Book Review: Al Jaffee's Mad Life: A Biography

Al Jaffee is a tireless satirist, inventor of the MAD magazine “fold-in” & my all-time favorite cartoonist. At 89, he is MAD magazine’s oldest & most prolific artist, having actively contributed to it for over five decades. His biography titled Al Jaffee's Mad Life tells the tragic story of this creator of incredibly funny cartoons and how this “master adapter” has surmounted overwhelming odds.
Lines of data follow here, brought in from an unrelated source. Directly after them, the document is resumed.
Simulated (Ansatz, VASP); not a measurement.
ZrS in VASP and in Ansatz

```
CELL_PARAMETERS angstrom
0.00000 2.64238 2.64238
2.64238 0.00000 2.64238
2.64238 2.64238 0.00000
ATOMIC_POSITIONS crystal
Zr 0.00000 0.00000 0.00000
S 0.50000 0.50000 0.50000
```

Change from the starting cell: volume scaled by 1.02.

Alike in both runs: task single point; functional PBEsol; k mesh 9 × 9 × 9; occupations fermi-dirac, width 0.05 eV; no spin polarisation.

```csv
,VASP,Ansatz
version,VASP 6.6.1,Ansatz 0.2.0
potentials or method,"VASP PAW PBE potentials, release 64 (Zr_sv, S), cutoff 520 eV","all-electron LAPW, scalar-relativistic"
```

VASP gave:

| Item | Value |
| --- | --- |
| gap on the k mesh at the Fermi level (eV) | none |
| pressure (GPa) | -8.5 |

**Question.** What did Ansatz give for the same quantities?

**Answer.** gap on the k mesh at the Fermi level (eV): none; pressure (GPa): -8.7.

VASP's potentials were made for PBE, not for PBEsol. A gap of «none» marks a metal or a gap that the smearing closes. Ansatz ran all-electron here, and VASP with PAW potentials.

His childhood was short-lived as he had a neglectant mother (an ultra-orthodox Jew) & a caring but absent father. His mother uprooted him & his three brothers from the US & the twentieth century and moved them to their native country of Lithuania which was still in the nineteenth century in terms of development. His father’s career as a manager at a department store took a hit and progressively went from bad to worse after he had to transport his family back to the US not once but twice. Despite flitting between countries & cultures, Al adapted well to difficult & changing circumstances. The turning point in his life came in 1935 when his drawing talent secured him a place in a prestigious art school in New York. Due to family pressures, he had to turn paterfamilias but all did not go well for him, his father & three brothers.

Al is a survivor who has braved huge odds. Inspite of his personal challenges, he has been regaling comic lovers worldwide with his unique brand of satire.

To me, Jaffee’s style of biting satire & mostly “anti-adult” themes is the cartooning equivalent of British writer Saki’s short stories. The blurb on the book’s cover flap neatly summarizes Al’s achievement -
To date he has pickled three generations of American kids in the brine of satire, and continues to bring millions of childhoods to untimely ends with the knowledge that parents are hypocrites, teachers are dummies, politicians are liars, and life isn’t fair.

This biography is sensitively written by Mary-lou Weisman, a friend of Al Jaffee for thirty years. She touchingly covers the highs & lows of Al’s roller-coaster life. The book of 200+ pages has over 70 original illustrations by Al.

I highly recommend this book to those who love Al Jaffee’s phenomenal work in MAD magazine or have a professional interest in cartooning.

A relatively cheap way of checking Al Jaffee’s work over five decades is to get yourself (like I did) a DVD compilation of over 600 issues of MAD Magazines in digital format from 1952 to 2006. It is titled Absolutely MAD Magazine - 50+ Years & costs less than 30 bucks.